Agro-processing is one of the mainstays of the South African economy. According to Statistics South Africa, it contributed R280-million to the gross domestic product in 2011 – 20% of the total amount coming from the manufacturing industry.

The Industrial Development Corporation is not currently focusing on primary agriculture, but its contributions to agro-processing, and previously high value agriculture, which it does through its Agro-Industries Strategic Business Unit, has had a massive impact on farming and food production – which means job creation in rural areas.

Its approach has been to focus on high-value crops and on the labour-intensive segments of the industry, in line with the desire of the democratic government to boost job creation and reduce rural poverty. Special funding schemes have been in place since 1994 to ensure clients grow financially while also creating jobs. In the 20 years since the new government came to power, the corporation had a major impact, approving R7.6-billion for the industry and helping to create 84 000 jobs.

The IDC supports projects countrywide, such as the table grape industry in Northern Cape. Between 1994 and 1999, it approved more than R500-million (at 2013 prices) for the sector. In the same period, it injected R400-million into the wine industry in Western Cape.

Karsten Boerdery, the largest table grape producer in the country, situated in the Northern Cape, has benefited substantially from the IDC since 1994. The corporation owns 36% of the farm, making it the second largest shareholder. It was instrumental in establishing various subsidiaries of Karsten Holdings, inclusive of New Gro. This project – which focusses on table grapes, livestock, sweet melons and watermelons – aims to empower 50 women shareholders.

The citrus sector has also benefited significantly from IDC's funding over the years. IDC is one of the largest equity players in the citrus industry. It has supported projects in Limpopo, Eastern Cape, Western Cape, Northern Cape and Mpumalanga. The IDC believes citrus farms are able to create more jobs per hectare than most other kinds of farm. The IDC has been involved in the development new citrus growing areas, especially in black spot free areas, the introduction of high value varieties especially around soft citrus as well as the introduction of black growers in the sector.

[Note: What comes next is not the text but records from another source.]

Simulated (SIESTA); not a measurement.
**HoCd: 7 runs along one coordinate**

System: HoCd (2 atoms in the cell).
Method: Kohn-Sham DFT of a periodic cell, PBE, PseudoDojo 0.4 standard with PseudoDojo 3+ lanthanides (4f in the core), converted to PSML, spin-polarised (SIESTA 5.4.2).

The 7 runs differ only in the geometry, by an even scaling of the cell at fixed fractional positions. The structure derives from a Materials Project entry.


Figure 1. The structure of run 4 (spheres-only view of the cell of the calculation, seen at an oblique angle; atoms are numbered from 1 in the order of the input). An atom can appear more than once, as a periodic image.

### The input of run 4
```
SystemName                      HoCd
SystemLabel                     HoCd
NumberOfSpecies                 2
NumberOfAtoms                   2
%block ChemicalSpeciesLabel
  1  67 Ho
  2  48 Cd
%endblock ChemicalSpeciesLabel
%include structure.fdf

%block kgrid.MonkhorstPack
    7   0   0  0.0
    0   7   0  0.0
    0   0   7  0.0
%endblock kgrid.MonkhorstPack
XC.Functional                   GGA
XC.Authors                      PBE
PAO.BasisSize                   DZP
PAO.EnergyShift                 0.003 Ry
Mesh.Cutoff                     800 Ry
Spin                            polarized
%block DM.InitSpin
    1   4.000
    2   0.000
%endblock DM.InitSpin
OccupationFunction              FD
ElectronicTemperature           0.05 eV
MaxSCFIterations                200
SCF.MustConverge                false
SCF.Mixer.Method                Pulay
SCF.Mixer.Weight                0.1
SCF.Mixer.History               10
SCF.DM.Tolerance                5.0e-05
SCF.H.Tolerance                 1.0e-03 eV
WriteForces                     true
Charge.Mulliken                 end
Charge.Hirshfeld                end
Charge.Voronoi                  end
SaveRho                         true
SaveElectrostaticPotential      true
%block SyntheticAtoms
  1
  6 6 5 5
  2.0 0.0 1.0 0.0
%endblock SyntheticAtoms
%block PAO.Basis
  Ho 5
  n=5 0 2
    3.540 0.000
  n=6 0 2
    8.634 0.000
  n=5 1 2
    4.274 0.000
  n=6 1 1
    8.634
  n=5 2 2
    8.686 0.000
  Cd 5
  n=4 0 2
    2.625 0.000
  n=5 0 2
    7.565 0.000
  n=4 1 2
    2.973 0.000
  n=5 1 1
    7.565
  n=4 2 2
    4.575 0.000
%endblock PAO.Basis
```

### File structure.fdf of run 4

In another innovative move to help farmers, in 2000, the IDC set up its Flood Relief Scheme for farmers affected by major floods. The scheme was put into use again in 2011, when floods hit farmers in Northern Cape and KwaZulu-Natal.

Red Sun Dried Fruit, for example, was able to continue operating after two floods hit the town of Keimoes, Northern Cape. Raisin farmers in the area had R767 000 worth of crops damaged. As a result, Red Sun went from producing 4 900 tons the previous year to just securing 1 300 tons. The IDC approached the company with a flood relief plan that carried it through 2011 and the first quarter of 2012. The company was able to keep on operating and hold on to its 79 workers.

With the coming of democracy, the IDC implemented a number of schemes to ensure the agro-processing sector remained a vital cog in the manufacturing industry. In 1994, the Orchards funding scheme was launched to stimulate investment in the labour-intensive export fruit industry. Over the next six years, 270 farmers benefited from this scheme to plant new or expand their operations.

In 2004, the Nguni Cattle project was launched in Eastern Cape and similar corporate social investment projects have since been rolled out in five other provinces. The IDC is examining ways to commercialise the concept. The corporation also tried its hand at bio-fuels from 2006, when it started work with the Central Energy Fund to determine the viability of establishing a bio-fuels industry.

By 2008, IDC had diversified its agro-processing portfolio and it funded the first marine aquaculture project in Eastern Cape. It approved R22-million for initial infrastructure and operational funding for Oceanwise, a kob fish farm located in the East London Industrial Development Zone. It has been green-listed by the World Wildlife Fund-Southern African Sustainable Seafood Initiative as its impact on the ocean is minimal. The IDC was also instrumental in the establishment of the commercial abalone industry.

One of the most innovative schemes is the Agro-Processing Linkage Scheme, created in 2011. It channels funding through a big company that, in turn, loans money to small, resource-poor farmers. It gives these farmers access to finance, a fixed supply of raw materials, and extra technical support they did not have previously. The scheme was successfully implemented for the Gledhow Sugar Mill in KwaDukuza, KwaZulu-Natal. With funding from the IDC and a private investor, 480 jobs were created.

More recently, the corporation's focus has shifted to supporting agro-processing with a view to maximise local beneficiation while realising the benefit of backward linkages into the agricultural sector, especially where these link with emerging black farmers.